Two approaches have been proposed in statistical and machine
learning communities in order to address the problem of uncovering
clusters with complex structure. One approach relies on the development
of clustering criteria that are able to accommodate increasingly complex
characteristics of the data. The other approach is based on
simplification of structure of data by mapping it to a different feature
space via a non-linear function and then clustering in the new space.
This dissertation covers three related studies: development of a novel
multi-dimensional clustering method, development of non-linear mapping
functions that leverage higher-order co-occurrences between features in
boolean data, and applications of these mapping functions for improving
the performance of clustering methods. In particular, we treat
clustering as a combinatorial optimization problem of finding a
partition of the data so as to minimize a certain criterion. We develop
a novel multi-dimensional clustering method based on a
statistically-motivated criterion proposed by J. Neyman for stratified
sampling from one-dimensional data. We show that this criterion is more
reflective of the underlying data structure than the seemingly similar
K-means criterion when second order variability is not homogeneous
between constituent subgroups. Furthermore, experimental results
demonstrate that generalization of the Neyman's criterion to
multi-dimensional spaces and development of the associated clustering
algorithm allow for statistically efficient estimation of the grand mean
vector of a population.
In the framework of the mapping-based approach to discovering complex
cluster structures, we introduced a novel adaptive non-linear data
transformation termed Unsupervised Second Order Transformation (USOT).

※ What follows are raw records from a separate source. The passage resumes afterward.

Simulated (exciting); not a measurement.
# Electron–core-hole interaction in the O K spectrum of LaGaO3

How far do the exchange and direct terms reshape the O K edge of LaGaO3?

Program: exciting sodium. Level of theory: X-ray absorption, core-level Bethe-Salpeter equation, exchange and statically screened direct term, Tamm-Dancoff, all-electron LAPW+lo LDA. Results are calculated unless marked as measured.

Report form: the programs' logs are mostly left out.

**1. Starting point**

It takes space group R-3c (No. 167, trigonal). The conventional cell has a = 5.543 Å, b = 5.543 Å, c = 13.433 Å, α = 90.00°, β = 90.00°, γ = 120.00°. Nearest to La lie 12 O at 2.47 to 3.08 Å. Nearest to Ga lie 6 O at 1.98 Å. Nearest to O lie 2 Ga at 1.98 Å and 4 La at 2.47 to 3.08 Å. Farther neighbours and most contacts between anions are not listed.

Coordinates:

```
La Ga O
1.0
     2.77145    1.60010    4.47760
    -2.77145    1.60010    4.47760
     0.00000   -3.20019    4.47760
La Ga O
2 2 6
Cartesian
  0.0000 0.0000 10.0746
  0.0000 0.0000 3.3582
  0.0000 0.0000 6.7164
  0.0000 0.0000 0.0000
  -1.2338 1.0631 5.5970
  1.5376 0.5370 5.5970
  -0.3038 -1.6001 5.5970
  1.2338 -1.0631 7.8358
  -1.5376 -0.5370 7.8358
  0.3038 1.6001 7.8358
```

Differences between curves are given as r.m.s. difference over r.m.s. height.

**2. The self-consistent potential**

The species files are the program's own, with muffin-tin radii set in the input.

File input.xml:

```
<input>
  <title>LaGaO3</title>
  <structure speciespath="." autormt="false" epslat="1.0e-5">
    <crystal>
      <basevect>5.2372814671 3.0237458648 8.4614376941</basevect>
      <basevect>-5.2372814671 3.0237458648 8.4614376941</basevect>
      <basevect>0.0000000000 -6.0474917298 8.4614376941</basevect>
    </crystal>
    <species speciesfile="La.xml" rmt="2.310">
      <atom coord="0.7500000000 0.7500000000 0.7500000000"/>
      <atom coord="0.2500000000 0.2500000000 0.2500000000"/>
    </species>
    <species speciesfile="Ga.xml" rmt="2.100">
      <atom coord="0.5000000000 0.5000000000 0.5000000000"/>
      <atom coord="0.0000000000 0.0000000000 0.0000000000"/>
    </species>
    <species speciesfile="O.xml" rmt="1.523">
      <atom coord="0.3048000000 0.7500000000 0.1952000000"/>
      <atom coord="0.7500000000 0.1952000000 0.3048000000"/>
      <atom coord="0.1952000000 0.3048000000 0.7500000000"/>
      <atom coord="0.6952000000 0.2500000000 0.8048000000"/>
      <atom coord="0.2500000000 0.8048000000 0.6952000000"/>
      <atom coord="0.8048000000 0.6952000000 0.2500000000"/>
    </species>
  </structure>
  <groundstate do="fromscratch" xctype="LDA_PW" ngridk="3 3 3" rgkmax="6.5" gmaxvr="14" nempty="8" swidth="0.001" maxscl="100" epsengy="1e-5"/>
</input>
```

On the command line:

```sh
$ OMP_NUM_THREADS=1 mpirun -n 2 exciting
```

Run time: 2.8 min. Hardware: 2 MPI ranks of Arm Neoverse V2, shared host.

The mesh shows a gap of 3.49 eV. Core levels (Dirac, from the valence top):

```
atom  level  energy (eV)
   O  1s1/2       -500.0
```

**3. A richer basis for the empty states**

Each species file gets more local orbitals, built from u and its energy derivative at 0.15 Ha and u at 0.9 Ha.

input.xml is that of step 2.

The novelties behind USOT are (a) that it leverages in a unsupervised
manner, higher-order co-occurrences between features in boolean data,
and (b) that it considers each feature in the context of probabilistic
relationships with other features. In addition, USOT has two desirable
properties. USOT adaptively selects features that would influence the
mapping of a given feature, and preserves the interpretability of
dimensions of the transformed space. Experimental results on text
corpora and financial time series demonstrate that by leveraging
higher-order co-occurrences between features, clustering methods
achieved statistically significant improvements in USOT space over the
original boolean space.